When a post-secondary institution and company work together it doesn’t always have to only be about business.

There is room for conversation, for sharing and, clearly, for art.

The Faculty of Education recently unveiled a new piece of art that was created specifically for it by educational technology firm Desire2Learn (D2L). The three-panel painting, created by D2L’s artist-in-residence Kristyn Watterworth, is now mounted prominently at the centre of Duncan McArthur Hall where it can be viewed by practically anyone who enters the building.

As Rebecca Luce-Kapler, Dean of the Faculty of Education, explains, the art piece got its start when Don Klinger, Associate Dean Graduate Studies and Research, found out about Ms. Watterworth. He then pitched the idea to D2L CEO John Baker who was happy to comply.

“Don Klinger and I brought him down and showed him the space, and at that time our Aboriginal garden was in full growth,” Dr. Luce-Kapler explains adding that Mr. Baker took photos of the garden as well as the proposed wall space. “You could see there was that sense of different kinds of education – that old brick wall and here’s this garden growing outside. So I think this piece captures that sense of all the dimensions of education.”

Once she saw the space she would be working with, Ms. Watterworth says she realized that she could create a large three-panel piece. The theme of past, present and future lined up well and she started creating the paintings, which draw on influences of abstract expressionism and futurism.

With the first panel she says she tried to create the dynamic of what education looked like in the past, where “knowledge was passed between people, always one-on-one, very central.” The image is dark and has a circular feel to it but remains static.

For the present, Ms. Watterworth says there’s still a darkness, and “it’s very structured, very compartmentalized. While there is movement it remains distinctive.” 

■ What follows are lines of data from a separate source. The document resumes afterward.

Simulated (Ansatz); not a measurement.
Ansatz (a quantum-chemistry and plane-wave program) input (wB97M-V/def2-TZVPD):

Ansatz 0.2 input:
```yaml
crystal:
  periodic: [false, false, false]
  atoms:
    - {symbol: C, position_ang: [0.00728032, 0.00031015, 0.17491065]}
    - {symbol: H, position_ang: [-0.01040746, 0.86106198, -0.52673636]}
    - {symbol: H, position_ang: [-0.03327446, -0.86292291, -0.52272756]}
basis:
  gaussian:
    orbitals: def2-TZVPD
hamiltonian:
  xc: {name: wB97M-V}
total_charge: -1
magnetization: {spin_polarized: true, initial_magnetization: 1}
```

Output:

The last panel presents a more hopeful vision, incorporating the shift in technology where “learning will be global” and more far-reaching.

“I tried to create that movement within that piece,” she says. “It’s really lit up and there are different changes in perspective and lighting. It feels more like glass than the others. They are very tactile and the last one is more smooth, flat and easy – and enlightened.”

Located on Student Street within Duncan McArthur Hall, the painting also highlights the role that art can play in a working and learning environment, says Alan Wilkinson, Assistant to the Associate Dean Undergraduate Studies, who has played a role in arranging many of the art pieces in the building.

“I think that art in institutions offers the people who work in that environment opportunities for reflection. They improve the work environment. They improve the learning environment by giving you moments to pause and look into something and draw meaning out,” he says. “That creates a dialogue and it can recur over and over. In addition, certain works of art speak to people very individually and very powerfully and that work of art can be a touchstone from one day to another, one week to another and it can provide a valuable support for what a student is doing within the building and what faculty members do as well.